Acoustic model testing
I have downloaded the corpus and trained decision tree clustered triphones with it. Now I would like to evaluate it's performance. Did anyone do this before me (I would like to compare my results so that I could see possible mistakes in my training process)? Is there something like a standardized list of test files?
What I did is that I randomly taken out approx 1600 recordings from the corpus and used it as testing data. At the moment I do not have any language model so I used uniform distribution for transition between words probabilities (+ word transition penalty).

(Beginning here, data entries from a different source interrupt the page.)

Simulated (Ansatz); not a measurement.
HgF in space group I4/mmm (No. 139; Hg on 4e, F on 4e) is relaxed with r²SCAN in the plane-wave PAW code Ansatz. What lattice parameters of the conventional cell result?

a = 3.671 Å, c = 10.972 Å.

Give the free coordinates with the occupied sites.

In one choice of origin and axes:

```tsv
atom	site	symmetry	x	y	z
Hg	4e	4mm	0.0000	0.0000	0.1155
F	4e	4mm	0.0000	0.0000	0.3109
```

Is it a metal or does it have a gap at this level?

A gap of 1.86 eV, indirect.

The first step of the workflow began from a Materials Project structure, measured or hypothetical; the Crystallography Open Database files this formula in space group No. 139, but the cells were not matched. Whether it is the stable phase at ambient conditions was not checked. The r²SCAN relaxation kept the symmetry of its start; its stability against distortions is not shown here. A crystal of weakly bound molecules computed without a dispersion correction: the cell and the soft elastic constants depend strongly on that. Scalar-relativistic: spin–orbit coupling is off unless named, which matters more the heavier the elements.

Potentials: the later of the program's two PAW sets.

With the complete vocabulary supplied with VoxForge (130k words) the results are the following (the scoring process was similar to the one used in HResults):
%Corr=33,14 Acc=29,80 H=6640 D=4306 S=9093 I=668 N=20039
If I restrict the vocabulary to only those words that can be found in the VoxForge prompts (approx 14k words) the results are a bit better:
%Corr=42,62 Acc=38,52 H=8540 D=4317 S=7182 I=821 N=20039
Since I did not work with a corpus of this size before (most of my previous ASR experiments were done with much smaller corpora and grammar based tasks) I cannot tell whether these results are good or bad. I am not even sure whether it is a good idea to test acoustic models separate from language models.
What I would like to do next is to try to incorporate some kind of language model into it. I think even simple unigram LM might help because if I look at the results they often consist of very rare (often non-english) words (e.g. HOW DOES YOUR WAGER LOOK NOW gets recognized as OO HOUT DARES WAAG GOLOB NURRE). Regarding that I would like to ask from which text were the prompts in voxforge generated. I am guessing that text should be used in LM training, I do not think (but maybe I am wrong) that a LM trained from completelly different source would perform very well.
--- (Edited on 2/10/2009 7:50 am [GMT-0600] by tpavelka) ---